Hello !

Trace: • Упражнения • Надо сделать • Kit ARM-CAN • Self-driving Vehicles Simulation • Principles of Instructions Encoding

Principles of Instructions Encoding

Principles of Instructions Encoding

In x86 processors, instructions are encoded using varying numbers of bytes. Some instructions are encoded in just a single byte, others require several bytes, and some are as long as 15 bytes. In general, instructions are composed with some fields as presented in figure 1.

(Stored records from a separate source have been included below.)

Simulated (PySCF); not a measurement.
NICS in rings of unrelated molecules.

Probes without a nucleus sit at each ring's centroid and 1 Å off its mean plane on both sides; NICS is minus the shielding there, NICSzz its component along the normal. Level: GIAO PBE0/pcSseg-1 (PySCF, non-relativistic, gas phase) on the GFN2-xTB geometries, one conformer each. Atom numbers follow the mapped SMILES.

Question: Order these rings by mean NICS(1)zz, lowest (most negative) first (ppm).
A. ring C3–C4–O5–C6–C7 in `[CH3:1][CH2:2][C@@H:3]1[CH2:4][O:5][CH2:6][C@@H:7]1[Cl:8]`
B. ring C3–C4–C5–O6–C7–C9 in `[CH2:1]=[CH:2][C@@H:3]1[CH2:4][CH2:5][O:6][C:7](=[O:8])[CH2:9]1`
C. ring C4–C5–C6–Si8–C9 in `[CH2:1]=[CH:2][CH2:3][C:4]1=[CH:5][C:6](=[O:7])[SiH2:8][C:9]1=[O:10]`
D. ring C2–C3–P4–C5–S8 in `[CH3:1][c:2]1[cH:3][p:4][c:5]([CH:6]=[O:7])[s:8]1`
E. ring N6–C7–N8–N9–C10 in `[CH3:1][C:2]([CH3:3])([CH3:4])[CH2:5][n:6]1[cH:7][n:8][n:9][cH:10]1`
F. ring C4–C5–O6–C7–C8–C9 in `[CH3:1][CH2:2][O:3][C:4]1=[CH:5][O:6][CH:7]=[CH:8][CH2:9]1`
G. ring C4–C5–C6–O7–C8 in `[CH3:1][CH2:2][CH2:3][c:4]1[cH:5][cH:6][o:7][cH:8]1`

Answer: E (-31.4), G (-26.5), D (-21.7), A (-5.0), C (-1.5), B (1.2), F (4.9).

Illustration of fields of the instrution — Figure 1: Fields of the instructions

The fields are as follows

Instruction prefixes
Opcode
MODR/M byte
SIB byte (Scale Index Base byte)
Displacement
Immediate data

The only field which is present in every instruction is the opcode. Other fields appear depending on the detailed function of the instruction, its arguments and modifications. Their appearance also depends on the target version of the processor (16, 32 or 64-bit). In the following sections, we will show some principles of each field encoding.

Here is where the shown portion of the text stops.